Pipeline Outline
The technical architecture of the project.
graph LR
A[Ingestion] --> B[Data Cleaner]
B --> C[Feature Extraction]
C --> D[Model Training]
D --> E[API serving model]
Data Ingestion
We expose a gRPC/REST API to allow us to control what data we're processing. The main idea here is to expose a very lightweight service that allows us to hit the NHL API, collect data, and upload that data to pachyderm.
We then pass that data into a cleaning/transformation pipeline that takes the raw data and cleans it up, and transforms it into a format that is more useful for our model.
Feature Extraction
Secondly we have the extraction pipeline. This pipeline takes stats and transforms them into something usable for the training pipeline. A lot of data like goals/assists translate very nicely into training models, however some data like where the game is/time of day, etc is a bit more difficult to use. We'll need to do some feature engineering to make this data usable.

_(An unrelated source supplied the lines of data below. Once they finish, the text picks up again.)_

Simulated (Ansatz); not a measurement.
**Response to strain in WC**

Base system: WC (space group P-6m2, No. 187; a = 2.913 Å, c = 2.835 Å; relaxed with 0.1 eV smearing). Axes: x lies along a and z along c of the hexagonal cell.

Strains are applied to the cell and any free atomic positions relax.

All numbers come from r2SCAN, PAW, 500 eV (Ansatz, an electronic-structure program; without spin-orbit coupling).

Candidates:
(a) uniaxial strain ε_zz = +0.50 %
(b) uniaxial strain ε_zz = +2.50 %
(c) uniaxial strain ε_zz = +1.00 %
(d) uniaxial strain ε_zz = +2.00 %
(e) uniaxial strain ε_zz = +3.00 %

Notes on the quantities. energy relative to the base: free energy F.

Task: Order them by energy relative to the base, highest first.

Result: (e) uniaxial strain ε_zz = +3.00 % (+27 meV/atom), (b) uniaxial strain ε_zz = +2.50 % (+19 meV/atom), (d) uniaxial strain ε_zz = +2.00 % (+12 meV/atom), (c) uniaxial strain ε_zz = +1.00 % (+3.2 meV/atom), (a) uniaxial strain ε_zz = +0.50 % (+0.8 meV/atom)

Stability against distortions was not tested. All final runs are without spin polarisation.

Note: We may in the future be able to feed data back into the model. For example, it's more impressive if a player scores against a hot goalie/shutdown defencemen rather than a cold goalie/rookie defencemen. We can use this data to help train our model.
Model Training
Thirdly we do the exciting thing. Training a model. We'll use the data we've collected and the features we've extracted to train a model. We'll use this model to predict how good a player will be.
Model Serving
Lastly we'll serve our model. We'll expose a gRPC/REST API that allows us to query our model and get predictions.